This is a simplistic implementation of DQN that works under CartPole-v0 with rendered pixels as input. It extends the implementation of pytorch's official DQN tutorial (which doesn't actually work) https://pytorch.org/tutorials/intermediate/reinforcement_q_learning.html.
It's tuned specifically for CartPole-v0 and will possibly fail for other tasks.
Due to the randomness of the DQN algorithm (random training samples & random network initialization), the training is not deterministic. You may have to restart a few times to get a satisfying result.

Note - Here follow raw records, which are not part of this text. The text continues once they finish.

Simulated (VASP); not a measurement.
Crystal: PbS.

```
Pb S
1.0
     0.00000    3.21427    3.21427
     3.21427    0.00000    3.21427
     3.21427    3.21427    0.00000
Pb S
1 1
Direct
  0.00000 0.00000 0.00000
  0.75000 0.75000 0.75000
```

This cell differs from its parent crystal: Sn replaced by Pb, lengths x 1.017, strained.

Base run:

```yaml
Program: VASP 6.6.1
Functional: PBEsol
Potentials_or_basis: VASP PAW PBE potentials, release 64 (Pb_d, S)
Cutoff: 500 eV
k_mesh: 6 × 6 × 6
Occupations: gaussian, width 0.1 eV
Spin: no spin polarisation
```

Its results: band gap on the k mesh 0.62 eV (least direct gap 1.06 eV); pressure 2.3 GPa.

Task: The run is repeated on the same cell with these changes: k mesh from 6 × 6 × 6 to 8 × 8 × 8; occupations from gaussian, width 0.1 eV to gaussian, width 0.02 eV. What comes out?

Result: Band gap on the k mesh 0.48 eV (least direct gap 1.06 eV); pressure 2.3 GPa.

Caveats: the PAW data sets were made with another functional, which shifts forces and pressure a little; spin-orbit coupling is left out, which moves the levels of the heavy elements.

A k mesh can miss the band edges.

The following 3 experiment results came from the same set of hyper parameters:
Trial | Max reward | Max 100-mean | Total episodes | Solved after (episodes) |
---|---|---|---|---|
0 | 1600 | 220 | 5000 | 3000 |
1 | 900 | 160 | 5000 | - |
2 | 2500 | 500 | 10000 | 700 |
The last column indicates when the 100-mean reached 200.
Last 300 episode history of training:
Parameter | Value |
---|---|
Learning rate | 3e-5 |
Target net update (steps) | 200 |
Batch size | 256 |
Gamma | 1 |
Memory size | 10000 |
Memory alpha | 0.6 |
Memory beta start | 0.4 |
Memory beta frames | 10000 |
eps start | 1.0 |
eps end | 0.01 |
eps decay | 10 |